Internet Linked to Local Suicide
In May a stunning USA TODAY/CNN GALLUP poll revealed that 3 out of every 4 teens in America are self-proclaimed “Internet junkies.” Perhaps not since the inception of rock music has something captivated the youth of America with as much fervor as the World Wide Web. This development was greeted with nearly unanimous praise, with the talking head political pundits nearly falling over themselves congratulating our children for embracing this new technology with such open arms.
But reality, of course, paints things with a much grimmer brush.
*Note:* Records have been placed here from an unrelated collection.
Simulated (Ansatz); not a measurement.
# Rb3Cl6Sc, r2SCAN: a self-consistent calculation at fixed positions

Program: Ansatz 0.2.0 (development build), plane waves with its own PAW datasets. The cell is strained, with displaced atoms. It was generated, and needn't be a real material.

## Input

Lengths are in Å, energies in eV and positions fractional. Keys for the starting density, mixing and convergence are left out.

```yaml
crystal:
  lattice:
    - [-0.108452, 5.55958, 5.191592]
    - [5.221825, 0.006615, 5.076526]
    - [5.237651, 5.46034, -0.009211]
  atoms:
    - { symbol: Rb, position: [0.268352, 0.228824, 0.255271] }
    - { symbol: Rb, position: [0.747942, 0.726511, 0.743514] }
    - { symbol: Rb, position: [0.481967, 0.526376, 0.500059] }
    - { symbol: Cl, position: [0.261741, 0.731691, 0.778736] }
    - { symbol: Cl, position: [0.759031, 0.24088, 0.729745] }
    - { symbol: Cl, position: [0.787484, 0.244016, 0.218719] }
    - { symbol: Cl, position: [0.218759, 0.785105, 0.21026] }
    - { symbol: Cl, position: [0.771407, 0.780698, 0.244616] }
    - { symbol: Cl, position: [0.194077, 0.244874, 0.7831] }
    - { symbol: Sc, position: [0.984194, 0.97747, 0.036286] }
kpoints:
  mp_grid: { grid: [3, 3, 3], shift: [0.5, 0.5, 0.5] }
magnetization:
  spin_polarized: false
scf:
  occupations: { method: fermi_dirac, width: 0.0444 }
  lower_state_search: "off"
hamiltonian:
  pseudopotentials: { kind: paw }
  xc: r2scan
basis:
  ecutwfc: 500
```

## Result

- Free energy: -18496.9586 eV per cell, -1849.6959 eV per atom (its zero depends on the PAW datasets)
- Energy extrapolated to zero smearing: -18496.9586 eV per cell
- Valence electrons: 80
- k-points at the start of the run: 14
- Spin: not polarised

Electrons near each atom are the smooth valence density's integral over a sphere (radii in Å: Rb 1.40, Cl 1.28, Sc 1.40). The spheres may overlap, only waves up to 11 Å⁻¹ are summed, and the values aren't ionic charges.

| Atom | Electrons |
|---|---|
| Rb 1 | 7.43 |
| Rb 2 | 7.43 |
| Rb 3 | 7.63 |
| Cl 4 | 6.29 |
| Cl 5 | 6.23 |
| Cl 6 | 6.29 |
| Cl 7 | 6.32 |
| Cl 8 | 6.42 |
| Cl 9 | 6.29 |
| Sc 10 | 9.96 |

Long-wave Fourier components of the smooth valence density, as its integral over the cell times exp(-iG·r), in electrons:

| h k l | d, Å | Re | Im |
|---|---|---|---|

Touted throughout the sleepy community of Pinedale as an athlete and a scholar of the highest order, sixteen-year-old Billy Smythe had an entire world ahead of him. A Varsity starter in basketball and a 4.0 student, Billy was a young man for whom admiration came easy. So liked was Billy amongst those in the community that nearly all of Pinedale's 1100 residents paid their respects last Sunday afternoon during an emotional closed casket ceremony.
Local sheriff Rick Remar was first on the grisly scene four days previous, when Billy's mother, a frantic Barbara Smythe, had called 911 to report a shotgun blast coming from within the vicinity of her property. “It was horrible,” recalls Sheriff Remar, his face a sickened mask of dark memories. “I found Billy laying facedown in a mud puddle. He had swallowed both barrels of the shotgun. Barbara had to identify him from the shoes he was wearing.”
But the darkest discovery was yet to be uncovered.
After a routine search of Billy's room, Sheriff Remar was shocked to find an entire quasi-criminal world of violence and porn contained within the young man's personal computer. “It was insane,” remembers Sheriff Remar. “Billy was visiting sites like Motivated By Rage and Consumption Junction. He had downloaded hundreds of pictures of pedophilia, bestiality, rape, and crime scene photos… [Billy] was like some kind of pervert let loose in a candy store.”
Billy's parents greeted this revelation with as much pain and suffering as the suicide itself. “I had no idea what he was up to,” said Billy's father, an emotionally distraught Theo Smythe. “I just thought he was doing his homework.”
As the disturbing trend of teen suicide cases continues to rise across the nation, retired Harvard Behavioral Professor David Course sees a direct correlation with Internet consumption. “I think it's pretty clear what's going on out there, “says Professor Course. “The last generation grew up with G.I Joe and the Nestle Quick rabbit, while today's youth spends their time surfing photos of genital piercing. Do you understand? We have a young kid throwing around a Nerf during recess, and then skipping home to download a video of some woman pleasuring herself on a bedpost. Parents need to seriously face what's going on, or these suicides will keep happening.”
Perhaps we'll never know what final image young Billy Smythe saw that forced him to end his life, but the reality of a closed casket for a sixteen-year-old boy should be enough to shake some sense into the parents of America.
The World Wide Web is nothing but a loaded weapon.